Comments on Small Datum: Aurora for MySQL is coming

$1.44 is for a 1 year term, $0.96 is for 3 year te...

2014-11-24T23:36:41.446-08:00

$1.44 is for a 1 year term, $0.96 is for 3 year term. the up-front fees are also different.

incremental backup <> redo log. it just means the changes to the data file. no different than what you do when backing up your home computer. Anurag@AWS

Not really. You get acks back to writes issued asy...

2014-11-24T23:33:08.737-08:00

Not really. You get acks back to writes issued asynchronously. Once enough come back for the things you need, you can ack the commit upwards. That said, certainly concurrent updates to a single row cause contention - that's the nature of ACID. But not for the reason you say. You can group commit updates to a single row just fine. There is no need to sync each commit separately. Anurag@AWS

For now, we kept the coarse grain invalidation as ...

2014-11-24T23:26:29.334-08:00

For now, we kept the coarse grain invalidation as in MySQL today. I agree with you that this has issues, but we don't want to change db surface area, and tracking this at a low level in the kernel is complex - particularly give SQL's expressiveness. In any case, I think the question on query caching is more the penalty in the query cache lookup (and locking) than the hit rate. That's fixable. Anurag@AWS

The pricing guide at http://aws.amazon.com/rds/aur...

2014-11-21T14:42:41.051-08:00

The pricing guide at http://aws.amazon.com/rds/aurora/pricing/ show $1.44/hour for reserved r3.8xlarge.

For backup I am skeptical that incremental backup can go too far back in time because of the extra time to apply deltas during recovery and because of servers with high-update rates will have huge deltas. Regardless people will figure that out soon.

How is invalidate done for the query cache? I have...

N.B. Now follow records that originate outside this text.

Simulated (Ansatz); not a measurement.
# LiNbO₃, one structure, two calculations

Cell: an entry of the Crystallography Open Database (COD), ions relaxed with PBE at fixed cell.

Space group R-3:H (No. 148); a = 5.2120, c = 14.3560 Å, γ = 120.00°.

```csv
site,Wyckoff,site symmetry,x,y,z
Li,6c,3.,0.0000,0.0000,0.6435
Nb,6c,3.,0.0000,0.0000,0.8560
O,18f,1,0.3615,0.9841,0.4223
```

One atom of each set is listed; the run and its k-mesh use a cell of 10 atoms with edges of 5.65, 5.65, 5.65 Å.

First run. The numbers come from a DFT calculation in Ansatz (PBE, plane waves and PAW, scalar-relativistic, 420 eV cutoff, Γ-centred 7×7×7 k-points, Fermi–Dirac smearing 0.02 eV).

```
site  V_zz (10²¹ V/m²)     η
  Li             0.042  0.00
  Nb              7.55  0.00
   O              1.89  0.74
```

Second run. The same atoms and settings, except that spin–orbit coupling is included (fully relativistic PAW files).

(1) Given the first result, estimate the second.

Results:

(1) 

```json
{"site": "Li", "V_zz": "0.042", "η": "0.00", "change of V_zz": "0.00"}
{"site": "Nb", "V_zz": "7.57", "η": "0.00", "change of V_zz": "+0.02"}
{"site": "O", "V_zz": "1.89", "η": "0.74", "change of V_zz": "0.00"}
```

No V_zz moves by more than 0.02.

2014-11-21T14:39:44.688-08:00

How is invalidate done for the query cache? I have seen caches work when invalidate is fine grain (invalidate cache results based on the keys that are changed) but that has required users to specify cache keys to invalidate as part of insert, update and delete statements. I have also seen query caches that don't work because results are invalidated whenever a table is modified. Without any details on your query cache, performance people won't be able to figure out whether it can be used. I assume that docs will eventually arrive. People are impatient for details because Aurora looks really impressive.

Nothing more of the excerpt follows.